The expiration of the New START treaty has left the United States and Russia without formal limits on their strategic nuclear arsenals for the first time in more than two decades. President Donald Trump says he wants to replace the lapsed pact with a “better” and more modern agreement—one that would also include China.
But former negotiators and nuclear policy experts warn that bringing Beijing into a three-way deal could dramatically complicate talks, potentially prolonging a period with no legally binding restraints on the world’s most powerful nuclear forces.
The End of New START
New START, signed in 2010, capped deployed strategic nuclear warheads at 1,550 each for the US and Russia and established an extensive system of inspections and data-sharing. Its expiration removes those verification mechanisms, raising fears of miscalculation, secrecy and a renewed arms race.
While Washington and Moscow have indicated interest in informal arrangements to avoid an immediate buildup, such stopgap measures would lack the transparency and enforcement of a formal treaty.
“This is a dangerous moment,” said former US negotiators, noting that arms control regimes typically take years—not months—to design and ratify.
Why China Changes Everything
Trump’s push to include China reflects a shifting global nuclear balance. Beijing’s arsenal is far smaller than those of the US and Russia, but it is expanding rapidly. According to independent estimates, China currently holds around 600 nuclear warheads, a number expected to grow significantly by the end of the decade.
China has repeatedly said it will not join arms control talks until Washington and Moscow reduce their arsenals to much lower levels. That stance puts Trump’s vision of a trilateral deal at odds with Beijing’s long-standing position.
As Russia deepens strategic ties with China amid the war in Ukraine, analysts say Moscow may also see advantages in delaying a comprehensive agreement.
A Risky Diplomatic Bet
Trump has framed nuclear arms control as part of a broader peacemaker agenda, arguing that existing treaties were poorly negotiated and outdated. He has suggested that starting from scratch could yield a more durable framework for the future.
Yet critics caution that dismantling an established system without a clear replacement risks years of uncertainty. Verification rules—arguably the backbone of arms control—are among the most complex elements to negotiate and cannot be improvised quickly.
“Without inspections, trust erodes fast,” one former US official said, warning that political assurances alone may not be enough to prevent escalation.
What’s at Stake
The US and Russia together control nearly 90% of the world’s nuclear warheads. With no treaty in force, both sides are technically free to expand their deployed forces, modernise delivery systems and reduce transparency—all while tensions over Ukraine, Nato and global alignments remain high.

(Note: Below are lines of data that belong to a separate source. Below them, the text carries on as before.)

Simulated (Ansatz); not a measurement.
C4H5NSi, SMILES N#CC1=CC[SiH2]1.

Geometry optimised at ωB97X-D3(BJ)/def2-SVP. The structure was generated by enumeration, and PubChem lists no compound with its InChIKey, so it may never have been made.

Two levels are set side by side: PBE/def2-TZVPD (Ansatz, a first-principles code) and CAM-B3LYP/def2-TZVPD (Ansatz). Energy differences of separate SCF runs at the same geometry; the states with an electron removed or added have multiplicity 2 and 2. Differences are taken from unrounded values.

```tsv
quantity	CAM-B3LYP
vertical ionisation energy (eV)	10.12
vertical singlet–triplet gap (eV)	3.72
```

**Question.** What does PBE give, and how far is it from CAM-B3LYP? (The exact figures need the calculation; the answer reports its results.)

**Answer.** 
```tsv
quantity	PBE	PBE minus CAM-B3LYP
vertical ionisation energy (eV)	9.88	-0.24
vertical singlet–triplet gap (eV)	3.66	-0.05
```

Regional allies are watching closely. European governments, in particular, fear that the absence of guardrails could revive Cold War-style nuclear brinkmanship, especially as there is no treaty limiting shorter-range tactical nuclear weapons.
The Road Ahead
The White House has signalled flexibility, suggesting parallel tracks of talks—one with Russia and another with China—could be explored. Whether that approach leads to a comprehensive framework or simply prolongs negotiations remains unclear.
For now, decades of nuclear arms control architecture hang in the balance. Trump’s gamble is that a bold reset will deliver a stronger deal. The risk is that, without New START, the world enters a prolonged period where nuclear restraint depends less on rules—and more on political calculation.